I think it takes a certain type of person to be a distance runner but, at the same time, people run for a variety of reasons. In the end they all endure the same during training and racing. Then there are the people who look at runners and ask “Why? They must be crazy!”
They just don’t get it.
Why do I run? Not quite sure to be honest. I am not sure if it is some sick part of me that, deep down, enjoys the suffering and pain. Or, maybe it is external and I enjoy the Band of Brothers environment formed with the people you train and race with. I like to imagine it is battle between both. The obligation to meet someone for a training run just so you are in better shape to beat them in a race next month.
Maybe that is it: I am competitive and running has a direct correlation between work put in and rewards returned. I grew up bike racing and was often frustrated that at the end of a 60 mile race I was cut off or pinched from moving forward in the sprint for the line. Even worse, a flat tire! Running is stripped down, bare bones competition. Convincing yourself you can endure a little more pain so you can you beat the guy who thinks he can out kick you. (HA! Yeah right, watch this buddy.) Success only comes from effort not technology or malfunctions.
If my love for running only came from competitiveness, then why am I cranky on days I cannot run and happiest on days I squeak in 20-30mins knowing I’ll be late to dinner? Maybe I am addicted. -Well, yeah, I’ll admit I am addicted.- If running were a person it would be the shrink I see 6-7 times per week. But, why running? Why not swimming and biking? I used to find the same pleasurable outlet with these sports but, running has stood the test of time.
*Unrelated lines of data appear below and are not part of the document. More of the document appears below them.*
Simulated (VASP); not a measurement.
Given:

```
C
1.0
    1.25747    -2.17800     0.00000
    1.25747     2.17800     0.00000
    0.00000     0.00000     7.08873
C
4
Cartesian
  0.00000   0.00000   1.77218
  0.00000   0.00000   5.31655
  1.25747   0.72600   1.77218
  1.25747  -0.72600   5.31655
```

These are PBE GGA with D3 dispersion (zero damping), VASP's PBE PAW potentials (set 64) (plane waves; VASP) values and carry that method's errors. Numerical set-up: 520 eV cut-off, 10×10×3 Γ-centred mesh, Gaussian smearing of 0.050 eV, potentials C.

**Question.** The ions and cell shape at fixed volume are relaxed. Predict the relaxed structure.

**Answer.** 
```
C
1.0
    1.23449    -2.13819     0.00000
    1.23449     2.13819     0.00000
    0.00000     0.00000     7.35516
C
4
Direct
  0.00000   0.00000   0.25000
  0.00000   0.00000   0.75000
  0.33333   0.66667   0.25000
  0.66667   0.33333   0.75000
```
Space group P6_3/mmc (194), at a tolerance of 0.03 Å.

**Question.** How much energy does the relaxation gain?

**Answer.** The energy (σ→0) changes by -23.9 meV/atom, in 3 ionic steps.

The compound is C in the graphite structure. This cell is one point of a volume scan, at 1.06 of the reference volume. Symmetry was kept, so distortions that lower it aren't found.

Those sports require equipment and a production just to get out the door. Running requires next to nothing and no planning. It could be running fits best into my busy schedule and travels well. I cannot think that is it because I think I would crave the preferred exercise Monday through Friday. There is just something about the groove I settle into on a hot summer night, with the sounds of my footsteps echoing off of the fence to my left keeping me company as I race a thunderstorm home.
I wonder if it is primal. Humans are incredibly efficient at running distances. Our bodies were built to metabolize, thermoregulate and rebound better than most mammals on earth. Our ability to mobilize and process complex molecules, such as fat, is second to none! I might be better connected to the primal instincts than those who ask “Why?”
A rebuttal to those who cannot find the inherent joy of running could be “Why not?”. I suppose that is paraphrasing the great George Mallory, first Brit to climb Mt Everest, who was quoted as saying “Because it’s there!” when asked “Why climb Mt. Everest?”
Another great, Bill Bowerman, was somewhat of a philosopher himself. He referred to “the meaning necessary to stay on this team [University of Oregon]”. I might broaden that to the “meaning necessary to remain focused on a goal.” Running will always offer endless opportunities to set goals but there has to be a meaning to pursue them.
Running is a loyal friend that is always there: daring you, laughing with you and at you, tearing you apart and putting you together, and allowing you to free the beast inside.
Why do I run?
Because I am crazy but, because you have read this, you probably are too.